Principal: Kids lose under sale 

The playground is for public use but it’s tucked around a corner and not visible from the road, so few outside the school use it.

ARANMORE Catholic Primary School fears kids will be left with a dire shortage of playspace if Vincent council sells off a playground neighbouring the Leederville school.

ACPS principal Jonnine Lamborne told this week’s council meeting “the school would be losing a well-utilised area that means a lot to our community”. 

She said the playground is “precious … for students who use it daily and to families who regularly gather there for school play and catchups”.

Due to a strange historical land swap Vincent council owns the little island of public open space tucked down an alleyway off Brentham Street. Because it can’t be seen from the road it’s mostly used by Aranmore kids at recess and after school. 

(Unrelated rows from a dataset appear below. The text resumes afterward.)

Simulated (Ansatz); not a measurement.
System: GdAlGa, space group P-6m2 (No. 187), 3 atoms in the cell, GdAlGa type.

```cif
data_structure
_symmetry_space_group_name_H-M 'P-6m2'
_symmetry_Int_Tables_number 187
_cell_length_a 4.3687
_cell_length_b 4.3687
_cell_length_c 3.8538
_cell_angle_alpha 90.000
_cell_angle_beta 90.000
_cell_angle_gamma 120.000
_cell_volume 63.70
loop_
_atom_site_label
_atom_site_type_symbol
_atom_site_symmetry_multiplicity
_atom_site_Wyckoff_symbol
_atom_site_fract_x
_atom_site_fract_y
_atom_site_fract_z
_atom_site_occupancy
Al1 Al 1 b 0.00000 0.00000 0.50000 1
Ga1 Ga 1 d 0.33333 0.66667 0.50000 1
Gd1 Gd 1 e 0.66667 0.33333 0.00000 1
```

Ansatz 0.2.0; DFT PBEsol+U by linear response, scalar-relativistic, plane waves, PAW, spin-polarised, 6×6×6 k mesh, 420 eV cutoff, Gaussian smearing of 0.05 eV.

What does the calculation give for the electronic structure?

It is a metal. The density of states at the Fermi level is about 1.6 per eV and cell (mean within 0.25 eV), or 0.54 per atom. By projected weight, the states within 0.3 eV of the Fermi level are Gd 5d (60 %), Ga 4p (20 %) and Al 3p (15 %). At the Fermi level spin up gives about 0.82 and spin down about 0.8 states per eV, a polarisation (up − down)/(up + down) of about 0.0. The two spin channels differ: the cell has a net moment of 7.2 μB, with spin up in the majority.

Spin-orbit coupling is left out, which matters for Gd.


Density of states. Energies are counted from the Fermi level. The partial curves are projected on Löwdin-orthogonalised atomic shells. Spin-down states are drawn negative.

Vincent council’s been considering rezoning and selling off the land for housing; if sold to a private developer the playground could be levelled for up to three storeys of apartments. 

The nearby surrounds has plenty of parkland courtesy of Brentham Street Reserve so the council’s plan is to use the sale proceeds to buy property in a suburb in more need of open space, but as of this week there was no solid plan about what to buy so it’d just go into a holding fund.

Ms Lamborne called out the council’s uncertainty, saying “at the moment we observe Peter is being robbed to pay Paul, except Paul doesn’t really know his purpose”.

No funds

The school doesn’t have funds to buy the land and its first preference is for no sale. If a sale does go ahead, its second best option is that it stays open for community recreation.  

For now, the council’s moving ahead with the rezoning which will be a lengthy process. In the meanwhile the council has asked Vincent staff to come up with some solid options for where the proceeds would be spent with an aim to get an equivalent of the 1700sqm being sold. They’re also flagging spending up to $299,000 of the sale proceeds on a new playground close to the school on Brentham Street Reserve, the other bit of parkland the school abuts.

Ms Lamborne said “the school community would be most pleased with this”, if significant landscaping was undertaken to clear site lines and have the playground close to the school.

She said those measures would “deter loiterers, voyeurs, and opportunists, as well as [allow] easy access for the staff and students. Closer access is essential for safety and in the event of an emergency”.